He may not look like a shark, but he's one of Europe's shrewdest young dealmakers. Guy Hands, 40, has helped put the private equity industry on Europe's business map. The Oxford graduate walked out of Goldman Sachs International in 1994 and set up shop at the London offices of Japan's Nomura International PLC. Since then, he has notched up some $15 billion in deals as chief of Nomura International's Principal Finance Group. "He is one of the finest financial brains in the City," says a competitor.
Hands goes where the cookie-cutter LBO firm rarely strays. He is bidding to take over Britain's much-maligned Millennium Dome. He has become Britain's second-largest owner of pubs, controlling five different chains with 4,750 establishments. He has also made big profits buying and selling a railroad rolling-stock leasing business and William Hill, a betting-parlor chain. And he is interested in managing the real estate of the government's tax authority, the Inland Revenue Service. That is potentially a $3 billion project over 20 years.

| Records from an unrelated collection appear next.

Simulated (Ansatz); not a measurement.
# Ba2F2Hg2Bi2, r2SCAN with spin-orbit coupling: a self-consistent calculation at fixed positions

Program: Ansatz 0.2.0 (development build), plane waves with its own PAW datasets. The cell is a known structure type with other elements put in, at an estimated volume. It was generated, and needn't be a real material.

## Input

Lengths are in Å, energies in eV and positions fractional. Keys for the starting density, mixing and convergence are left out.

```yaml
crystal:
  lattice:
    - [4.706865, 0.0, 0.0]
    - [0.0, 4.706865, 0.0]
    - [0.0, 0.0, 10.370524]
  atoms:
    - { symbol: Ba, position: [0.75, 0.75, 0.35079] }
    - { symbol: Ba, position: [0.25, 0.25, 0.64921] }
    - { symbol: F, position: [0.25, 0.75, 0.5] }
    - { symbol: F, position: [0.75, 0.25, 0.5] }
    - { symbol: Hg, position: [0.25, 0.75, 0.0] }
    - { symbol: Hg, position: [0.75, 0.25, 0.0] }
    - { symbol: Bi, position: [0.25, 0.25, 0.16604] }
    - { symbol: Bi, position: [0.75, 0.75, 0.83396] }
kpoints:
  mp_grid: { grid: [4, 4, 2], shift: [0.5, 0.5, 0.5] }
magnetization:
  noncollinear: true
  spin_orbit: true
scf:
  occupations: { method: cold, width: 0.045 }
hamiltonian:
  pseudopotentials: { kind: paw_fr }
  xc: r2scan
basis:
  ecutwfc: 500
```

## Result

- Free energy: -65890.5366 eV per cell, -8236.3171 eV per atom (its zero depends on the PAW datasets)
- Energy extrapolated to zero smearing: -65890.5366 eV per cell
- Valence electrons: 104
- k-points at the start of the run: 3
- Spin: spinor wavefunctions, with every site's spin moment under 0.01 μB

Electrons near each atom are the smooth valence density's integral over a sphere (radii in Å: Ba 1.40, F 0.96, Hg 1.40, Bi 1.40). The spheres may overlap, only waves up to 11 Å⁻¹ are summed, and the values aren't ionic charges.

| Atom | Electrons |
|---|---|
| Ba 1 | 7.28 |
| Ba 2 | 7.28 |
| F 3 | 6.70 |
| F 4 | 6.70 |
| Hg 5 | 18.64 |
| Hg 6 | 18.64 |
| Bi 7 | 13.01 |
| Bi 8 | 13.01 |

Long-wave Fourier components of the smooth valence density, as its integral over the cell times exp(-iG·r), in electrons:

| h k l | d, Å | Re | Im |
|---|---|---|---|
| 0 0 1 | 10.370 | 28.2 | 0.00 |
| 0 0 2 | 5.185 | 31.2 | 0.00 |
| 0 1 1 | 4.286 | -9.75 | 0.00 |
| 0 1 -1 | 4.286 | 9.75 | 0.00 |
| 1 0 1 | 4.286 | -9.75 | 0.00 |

Hands doesn't have to disclose how much he has made for Nomura International, but sources say it is more than $1.9 billion after paying the Japanese parent one-quarter point plus the LIBOR rate on its capital. A lot of his profits have come from sophisticated reconfigurations of his acquisitions' finances.
With many more players in the game, things may get tougher. But with his smarts and drive, Hands will still be a winner.